I've started writing complimentary articles on sites that's allow do follow but I know I need a variety of links so know I need to do this as well.
Martinez 🎓 » Charlotte
Don't obsess over links. There are better uses of your time and energy.
Charlotte ✍️ » Martinez
I need them if I want my articles to rank though. My website is less than a year old, when I compare my SEO with my comp my articles aren't ranking I guess because Google doesn't see my site as trustworthy
Martinez 🎓 » Charlotte
No, you don't need them if you want your articles to rank. THAT is an SEO myth.
The frenzy over link-building arose from the realization (sometime around 2003) that artificially increasing a backlink profile (via a process called "Google Bombing") would give people an advantage.
Such links violated the search engine guidelines. But many Web marketers invested the next 10-12 years in various strategies to boost their backlink profiles.
It was all spam. And of course it helped – until Google figured out how to render the links ineffective. And many thousands of Websites received manual penalties. After the Penguin 1.0 algorithm rolled out in 2012, the "manual penalties" declined in number but Penguin still hurt thousands of sites.
Writing guest posts for so-called "do-follow links" also violates search engine guidelines. Google began systematically cracking down on the practice in 2013.
It's okay to write guest posts but if you're only doing it for links that boost search rankings you're setting a time bomb that will eventually hurt the site.
When it comes to links, you should look at your site (and every site that you optimize) with 1 question foremost in mind: "Why isn't anyone linking to this site?"
Answer that question and you can begin focusing on creating the kind of site people link to.

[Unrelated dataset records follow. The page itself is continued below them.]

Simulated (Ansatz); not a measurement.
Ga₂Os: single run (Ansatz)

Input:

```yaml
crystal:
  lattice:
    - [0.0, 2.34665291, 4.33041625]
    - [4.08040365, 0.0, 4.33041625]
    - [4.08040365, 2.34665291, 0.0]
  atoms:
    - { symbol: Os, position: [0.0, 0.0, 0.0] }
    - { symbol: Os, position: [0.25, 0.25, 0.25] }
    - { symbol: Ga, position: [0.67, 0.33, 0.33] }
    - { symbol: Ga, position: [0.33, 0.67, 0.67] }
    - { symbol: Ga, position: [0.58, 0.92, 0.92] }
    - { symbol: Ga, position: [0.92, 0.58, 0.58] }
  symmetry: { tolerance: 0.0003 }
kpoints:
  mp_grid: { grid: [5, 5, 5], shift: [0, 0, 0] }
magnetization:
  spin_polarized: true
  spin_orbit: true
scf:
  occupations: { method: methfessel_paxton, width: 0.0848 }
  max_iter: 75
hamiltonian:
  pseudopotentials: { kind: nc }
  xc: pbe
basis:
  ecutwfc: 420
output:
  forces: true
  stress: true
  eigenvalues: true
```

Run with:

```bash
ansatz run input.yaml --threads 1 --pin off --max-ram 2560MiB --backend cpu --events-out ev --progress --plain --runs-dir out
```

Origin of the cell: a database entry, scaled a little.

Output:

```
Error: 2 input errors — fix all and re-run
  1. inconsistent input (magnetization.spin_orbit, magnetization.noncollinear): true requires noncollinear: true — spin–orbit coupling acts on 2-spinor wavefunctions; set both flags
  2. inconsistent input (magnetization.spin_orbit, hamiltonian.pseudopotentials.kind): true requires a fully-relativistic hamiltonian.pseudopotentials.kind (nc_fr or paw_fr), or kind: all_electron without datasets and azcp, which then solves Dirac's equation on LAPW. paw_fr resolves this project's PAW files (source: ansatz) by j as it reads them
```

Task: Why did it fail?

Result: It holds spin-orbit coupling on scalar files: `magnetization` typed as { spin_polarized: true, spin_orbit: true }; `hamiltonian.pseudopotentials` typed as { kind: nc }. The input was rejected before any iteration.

And, believe me, people will naturally link to just about any topic on any kind of site as long as they think it's useful to do so. No guest posts required. No budget required.
I earn links every year. It becomes easier to do as you earn more links – and that rightfully feels unfair to most people. But you can share your content on social media and, frankly, well-written content does rank on its own for many less competitive queries.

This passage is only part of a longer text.